Rock and roll isn’t dead. But it doesn't live in the West anymore.
At the beginning of January, Nigerien guitarist Mdou Moctar played over an hour of face-melting west African rock to a nearly sold-out crowd at DC’s Union Stage. If you’re unfamiliar with the long tradition of West African guitar, imagine Prince playing southern blues with an Islamic wedding ensemble. Moctar’s electric adaptation of Tuareg guitar adds layers of psychedelia to this tradition, making for a relentless live show evoking classic American arena rock.
He and his three bandmates had the incessant stamina of a jam band, but an electric, Hendrixian energy. The final songs of the set were extended to dizzying, repetitive lengths, evoking the meditative adrenaline of devotional Sufi music…or EDM. Moctar has a self-assured presence. He is animated and confident, but maintains a distinct west African swagger, flashing his lefty Fender and winking at the crowd.
Moctar was flanked by a secondary guitarist seemingly plucked from a Tuareg wedding party and a bassist who looked like a member of Vampire Weekend, still in undergrad. The cheeky overtones of globalization were not lost on me.
On the other hand, Baltimore openers Horse Lords looked like four gents from a suburban accounting firm practicing for an open mic at the annual company retreat. This was a lesson in not judging a book by its cover. Close your eyes, and Horse Lords sounded like inhuman conductors of meticulous, yet chaotic math rock of the highest order. When I say “math rock,” I mean it. Each band member was in an intense state of concentration, seemingly counting their way through complex time signatures, polyrhythms, precisely crafted moments of dissonance and seamless, unceasing transitions between songs. It was the type of jaw-dropping kinetic experimentation and nerdy charisma that reignited my love for Baltimore’s weirdo music scene.

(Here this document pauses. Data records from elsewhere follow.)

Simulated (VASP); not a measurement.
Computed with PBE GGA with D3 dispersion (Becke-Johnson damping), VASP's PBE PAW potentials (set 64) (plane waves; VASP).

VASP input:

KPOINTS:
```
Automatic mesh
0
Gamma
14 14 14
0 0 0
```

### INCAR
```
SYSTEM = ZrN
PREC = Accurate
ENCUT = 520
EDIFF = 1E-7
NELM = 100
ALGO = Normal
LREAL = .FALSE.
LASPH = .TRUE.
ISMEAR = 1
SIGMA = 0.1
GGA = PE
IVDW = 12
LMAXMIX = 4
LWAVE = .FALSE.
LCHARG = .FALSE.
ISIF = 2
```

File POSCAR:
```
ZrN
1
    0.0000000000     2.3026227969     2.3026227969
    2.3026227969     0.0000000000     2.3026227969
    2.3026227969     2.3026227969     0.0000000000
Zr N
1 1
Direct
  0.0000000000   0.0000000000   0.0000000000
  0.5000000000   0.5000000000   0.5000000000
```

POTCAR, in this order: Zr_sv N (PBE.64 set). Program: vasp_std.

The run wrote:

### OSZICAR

Horse Lords was a head-turning opening act for those unfamiliar with the quartet. As a lover of all things experimental, I’m tempted to say they stole the show. But that's probably a biased exaggeration.
The two acts were smartly booked for different, yet tangential crowds; Horse Lords for the detailed listener who silently watches a band play with the same careful attention as an art student at an O’Keeffe exhibit, and Mdou Moctar for the worldly music lover who gives equally adoring attention, but participates eagerly in the frenzy of an exotic live set like a student on gap-year. Both crowds have a deep reverence for off-the-beaten-track musicians with the ability to create hypnotic and unrelenting experiences. And both artists had the ability to deliver.